July 20, 2001                                          Robert D. Neudorfer
                                                       President and Chief
                                                       Executive Officer
                                                       (412) 231-7297

                   WSB HOLDING COMPANY ANNOUNCES SPECIAL
                   -------------------------------------
                 MEETING OF STOCKHOLDERS TO APPROVE MERGER
                 -----------------------------------------
                       WITH ESB FINANCIAL CORPORATION
                       ------------------------------

PITTSBURGH, PENNSYLVANIA.  WSB Holding Company (OTC: WSBH) announced today that
it will hold its special meeting of stockholders on August 30, 2001 in order
for stockholders to consider the merger agreement with ESB Financial
Corporation.  It is anticipated that the proxy statement will be mailed on or
about July 26, 2001 to WSB stockholders of record on July 16, 2001.  The
special meeting will be held at 4:30 p.m. on Thursday, August 30, 2001 at the
branch office of Workingmens Bank located at 5035 Curry Road, Pittsburgh,
Pennsylvania.

Under the terms of the agreement, WSB Holding Company and Workingmens Bank
will merge into ESB Financial Corporation and ESB Bank, respectively.  Each
common share of WSB Holding Company will receive the right to elect to receive
$17.10 in cash or in ESB Financial Corporation common stock, subject to an
overall requirement that 51% of the total outstanding WSB Holding Company
common stock to be exchanged for stock.  It is anticipated that the merger will
be completed by mid-October, 2001. WSB Holding's Annual Meeting of
Stockholders for 2001, normally held in October, has been postponed
indefinitely, and will be rescheduled in the event that the closing of the
merger does not occur as scheduled.

Robert D. Neudorfer, President and Chief Executive Officer of WSB Holding
Company and Workingmens Bank, stated that he is "very pleased to be joining
with ESB Financial Corporation and looks forward to the benefits this
affiliation will offer our shareholders, employees, and customers."
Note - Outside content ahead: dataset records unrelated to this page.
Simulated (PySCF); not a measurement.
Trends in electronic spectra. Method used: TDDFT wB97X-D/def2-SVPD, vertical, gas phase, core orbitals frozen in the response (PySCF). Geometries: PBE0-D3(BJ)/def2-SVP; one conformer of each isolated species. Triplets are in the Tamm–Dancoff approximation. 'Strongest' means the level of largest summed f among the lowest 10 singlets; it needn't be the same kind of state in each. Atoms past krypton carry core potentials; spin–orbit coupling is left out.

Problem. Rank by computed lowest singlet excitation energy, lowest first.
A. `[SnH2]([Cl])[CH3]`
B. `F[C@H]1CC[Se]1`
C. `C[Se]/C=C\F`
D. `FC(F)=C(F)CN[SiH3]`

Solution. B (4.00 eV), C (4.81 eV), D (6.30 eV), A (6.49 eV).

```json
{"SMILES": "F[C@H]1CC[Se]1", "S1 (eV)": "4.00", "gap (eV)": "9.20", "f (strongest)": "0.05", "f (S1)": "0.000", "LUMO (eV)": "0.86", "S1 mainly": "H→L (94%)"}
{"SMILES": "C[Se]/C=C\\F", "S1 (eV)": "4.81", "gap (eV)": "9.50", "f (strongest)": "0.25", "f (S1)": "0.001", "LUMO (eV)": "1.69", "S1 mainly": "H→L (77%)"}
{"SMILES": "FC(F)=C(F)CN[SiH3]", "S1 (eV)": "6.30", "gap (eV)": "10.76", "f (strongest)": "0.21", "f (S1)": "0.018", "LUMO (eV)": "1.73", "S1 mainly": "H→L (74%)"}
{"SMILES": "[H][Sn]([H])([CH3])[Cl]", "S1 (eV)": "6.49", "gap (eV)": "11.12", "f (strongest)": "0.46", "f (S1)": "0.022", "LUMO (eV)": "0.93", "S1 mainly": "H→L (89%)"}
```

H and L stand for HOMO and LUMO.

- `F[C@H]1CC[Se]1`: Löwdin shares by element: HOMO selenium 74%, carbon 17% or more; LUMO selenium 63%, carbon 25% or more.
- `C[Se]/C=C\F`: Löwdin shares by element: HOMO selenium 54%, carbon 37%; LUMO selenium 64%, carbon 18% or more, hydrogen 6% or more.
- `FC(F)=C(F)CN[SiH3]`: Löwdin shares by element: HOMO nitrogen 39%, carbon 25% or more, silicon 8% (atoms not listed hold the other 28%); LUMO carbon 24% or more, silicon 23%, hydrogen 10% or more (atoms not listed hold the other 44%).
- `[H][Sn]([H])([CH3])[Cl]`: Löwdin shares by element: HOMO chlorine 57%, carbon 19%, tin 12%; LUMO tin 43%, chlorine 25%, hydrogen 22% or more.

WSB Holding Company is the parent holding company of Workingmens Bank, which
has two full service bank offices in Western Pennsylvania.  The common stock
of WSB Holding is traded on the OTC Bulletin Board under the symbol "WSBH."
ESB Financial Corporation is the parent holding company of ESB Bank which
offers a wide variety of financial products and services through 16 full
service offices throughout Western Pennsylvania.  The common stock of ESB
Financial is traded on the Nasdaq Stock Market System under the symbol of
"ESBF."

ESB Financial and WSB Holding will be filing relevant documents concerning the
merger with the Securities and Exchange Commission ("SEC"), including a
registration statement on Form S-4 containing a prospectus/proxy statement.  We
urge investors to read these documents because they contain important
information.  Investors will be able to obtain these documents free of charge
at the SEC's website, www.sec.gov.  In addition, documents filed with the SEC
by ESB Financial will be available free of charge from the Secretary of ESB
Financial at 600 Lawrence Avenue, Ellwood City, Pennsylvania 16117, telephone
(724) 758-5584 and documents filed with the SEC by WSB Holding will be
available free of charge from the Secretary of WSB Holding at 807 Middle
Street, Pittsburgh, Pennsylvania 15212, telephone (412) 231-7297.  WSB Holding
and its directors and executive officers may be deemed to be participants in
the solicitation of proxies to approve the merger.  WSB Holding investors
should read the prospectus/proxy statements and other documents to be filed
with the SEC carefully before making a decision concerning the merger.